Besides helping customers, a good deal of time was spent unpacking boxes and putting price stickers on merchandise. We'd receive a few boxes a day from a centralized distribution center. Game hardware and major new releases would come straight from the vendor but the majority of our stock came from the warehouse. In each box was a sheet of price stickers. We had to match up the stickers to their corresponding item, not exactly rocket science. Nearly every day we received a list of price changes that was sent through the register system. When the registers booted-up in the morning they'd print-off a list of price changes and company news. Little strips of register paper weren't really the most effective way to communicate but it got the job done. Hunting down items to re-price ate up a chunk of time every day.



By far though, the activity that consumed most of our non-customer-service time was shrink wrapping. In the back of the store we had a shrink wrap machine and heat gun. The shrink wrap machine had a spool of shrink wrap and an arm to cut the wrap. To seal the wrap this arm had an incredibly hot coil that fused the wrap while cutting it. OK, I'm not really good at describing this process but maybe you get the picture. The heat gun was a heavy, oversized hairdryer. First-degree burns and fume-induced hallucinations were common.

Shrink wrapping was done for two reasons. The primary one was to create display cases. When a game arrived that didn't have a box on the shelf we made a new display case for it. This involved removing the contents and storing them in a crude filing system in the backroom. The empty box was shrink wrapped (or is it shrunk wrapped?) for display. When someone bought the last copy of a game we quickly reassembled everything. The other use for shrink wrap was to restock returned items. Elbo had a very liberal return policy that let customers return games within 10 days for any reason provided it was in new condition. This policy made us a free-rental store for some. We had a "no returns" list behind the counter of customers who abused this policy. In general it worked out well. It was a courtesy to the regular customers who occasionally picked-up a dud.
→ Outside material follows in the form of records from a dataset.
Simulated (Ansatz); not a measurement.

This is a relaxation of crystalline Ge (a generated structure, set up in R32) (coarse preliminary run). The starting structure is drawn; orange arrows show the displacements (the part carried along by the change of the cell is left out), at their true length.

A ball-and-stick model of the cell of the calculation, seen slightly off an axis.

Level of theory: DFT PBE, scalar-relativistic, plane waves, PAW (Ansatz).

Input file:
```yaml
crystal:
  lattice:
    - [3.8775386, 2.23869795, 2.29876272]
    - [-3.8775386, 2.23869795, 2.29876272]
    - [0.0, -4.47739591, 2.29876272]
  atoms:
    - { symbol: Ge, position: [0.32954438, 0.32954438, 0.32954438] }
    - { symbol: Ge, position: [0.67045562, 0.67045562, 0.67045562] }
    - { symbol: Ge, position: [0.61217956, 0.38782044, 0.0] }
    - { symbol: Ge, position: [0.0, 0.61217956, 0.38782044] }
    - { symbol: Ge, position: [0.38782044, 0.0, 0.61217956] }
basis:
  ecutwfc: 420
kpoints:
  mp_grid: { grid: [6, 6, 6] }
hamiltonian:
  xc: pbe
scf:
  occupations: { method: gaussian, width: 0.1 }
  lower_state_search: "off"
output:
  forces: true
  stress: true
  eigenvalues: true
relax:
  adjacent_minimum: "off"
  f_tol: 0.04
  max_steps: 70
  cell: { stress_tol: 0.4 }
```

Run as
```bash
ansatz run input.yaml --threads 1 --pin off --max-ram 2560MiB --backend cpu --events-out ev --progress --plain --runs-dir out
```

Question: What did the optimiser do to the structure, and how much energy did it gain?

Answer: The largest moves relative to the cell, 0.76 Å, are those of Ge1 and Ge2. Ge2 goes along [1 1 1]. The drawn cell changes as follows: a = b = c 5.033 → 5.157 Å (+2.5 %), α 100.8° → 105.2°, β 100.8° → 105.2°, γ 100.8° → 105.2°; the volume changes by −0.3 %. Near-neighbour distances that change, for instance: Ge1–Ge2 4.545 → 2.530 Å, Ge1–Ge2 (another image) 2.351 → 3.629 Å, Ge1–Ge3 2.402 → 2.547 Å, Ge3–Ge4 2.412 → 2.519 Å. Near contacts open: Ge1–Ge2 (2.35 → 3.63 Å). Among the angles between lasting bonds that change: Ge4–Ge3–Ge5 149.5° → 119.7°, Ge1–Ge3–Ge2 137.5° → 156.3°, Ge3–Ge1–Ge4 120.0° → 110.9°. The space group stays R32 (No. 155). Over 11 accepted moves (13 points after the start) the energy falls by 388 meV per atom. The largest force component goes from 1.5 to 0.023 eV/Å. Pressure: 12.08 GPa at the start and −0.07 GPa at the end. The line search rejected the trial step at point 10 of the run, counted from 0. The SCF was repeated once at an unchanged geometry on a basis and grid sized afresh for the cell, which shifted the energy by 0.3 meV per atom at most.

Over time the return policy would be slowly chipped away at. The addition of preowned games ultimately led to the death of the return policy. If you didn't like a game it could be traded-in for a fraction of the original price but full refunds would vanish. The old return policy made sense in a world with few rental stores and cartridge-based games, with wide access to rentals and demo discs it doesn't anymore.



I enjoyed working at a busy shopping mall. I was, and still am to a point, a mallrat. There's just something fun about being in an active shopping center with a wide assortment of shops. I'd probably adjust well to living in a city like Tokyo (other than the whole not-being-able-to-speak-Japanese thing). Our store was located near a Gloria Jean's Coffee, since I was a young caffeine addict that was great. I'd frequently take a break to go flirt with the girls at the counter and score a free coffee (although not much else).